I stumbled upon this forum looking for a good place to ask a question about "In Search of Lost Time" by Marcel Proust.

I'm close to finishing my first reading of Swann's Way and I have mixed feelings.

The prose and the sentiments are incredibly beautiful and make me want to keep reading. I love the way that it's written. It flows while also being unpredictable. I can relate to how the narrator *sees* and thinks.

But my problem is that other than the narrator, and the narrator's grandmother (the one who always goes to the garden when it rains), are all dreadfully unlikable characters that i feel a physical distaste for. by part two of the book, where the narrator is no longer a character but is talking about Swan and his friends and lifestyle..... by goddess are all these people so awful! I get mixed feelings reading it because i read a beautiful or humorous passage that makes me want to immerse myself in reading it, but then i find myself spending time with all these uptight, repressed, passive-agressive, self-important freaks who can't communicate and i simply cannot relate to a single one of them.

So here's my question -- do the characters in later books in the series become more likable and relatable? I relate to narrator and the narrator's grandmother but i cannot relate to anyone else in the book, and for me to get desirably immersed in a novel the characters have to be people that I enjoy being around. I'd really like to keep reading Proust because there's something that attracts me to his writing, but if he only writes about ****ty people then I will not continue the series. Please tell me there's better characters further into the series !!

Lykren
12-04-2014, 01:05 AM
I can't tell you what the book is like. I haven't started it yet, but I will in a week or two, when I finish the novel I'm currently reading. But I would suggest that your equating of 'unpleasant' characters with 'bad' characters represents a false dichotomy. A 'good' character is one who seems real and living. That is all. Whether they are cruel, benevolent, friendly, boring, stuck-up, or artistic is beside the point.
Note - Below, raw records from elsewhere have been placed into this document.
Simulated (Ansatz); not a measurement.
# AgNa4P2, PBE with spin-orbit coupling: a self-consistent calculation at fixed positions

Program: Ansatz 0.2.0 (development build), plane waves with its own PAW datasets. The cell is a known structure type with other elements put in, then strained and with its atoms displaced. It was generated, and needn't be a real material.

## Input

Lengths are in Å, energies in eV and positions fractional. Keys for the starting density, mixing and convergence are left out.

I would suggest that examining the lives of people whom you cannot sympathize with is part and parcel of the art of reading. If Proust is really such a good writer as you say (I can't comment directly, though I know his reputation is fantastic) then it seems improbable that his characters are thin and simplistic.

romeoindespair
12-04-2014, 02:42 AM
I'm barely into the third volume so I hope I'm qualified to help. I'm pretty sure your referring to the Verdurins yes there awful but trust me when I say every other person you meet is miles above them.


Funnily enough there painter M. Biche comes back later as probably my favorite character. He and proust so far seem to have a pretty good friendship. Besides that in volume 2 he starts hanging out with a bunch of girls that seem nice enough and even kinda starts dating one.

ruledbydirt
12-11-2014, 05:10 PM
I can't tell you what the book is like. I haven't started it yet, but I will in a week or two, when I finish the novel I'm currently reading. But I would suggest that your equating of 'unpleasant' characters with 'bad' characters represents a false dichotomy. A 'good' character is one who seems real and living. That is all. Whether they are cruel, benevolent, friendly, boring, stuck-up, or artistic is beside the point.
I'm not a man of objective opinion. Yes, the characters are realistic, which might make them seem admirable in a critical sense, but I'm not a critic. I'm a reader. I never said they were badly written characters; I said that they were unpleasant and difficult to relate to. I don't read to establish some detached intellect which can understand without feeling, I read for pleasure and companionship.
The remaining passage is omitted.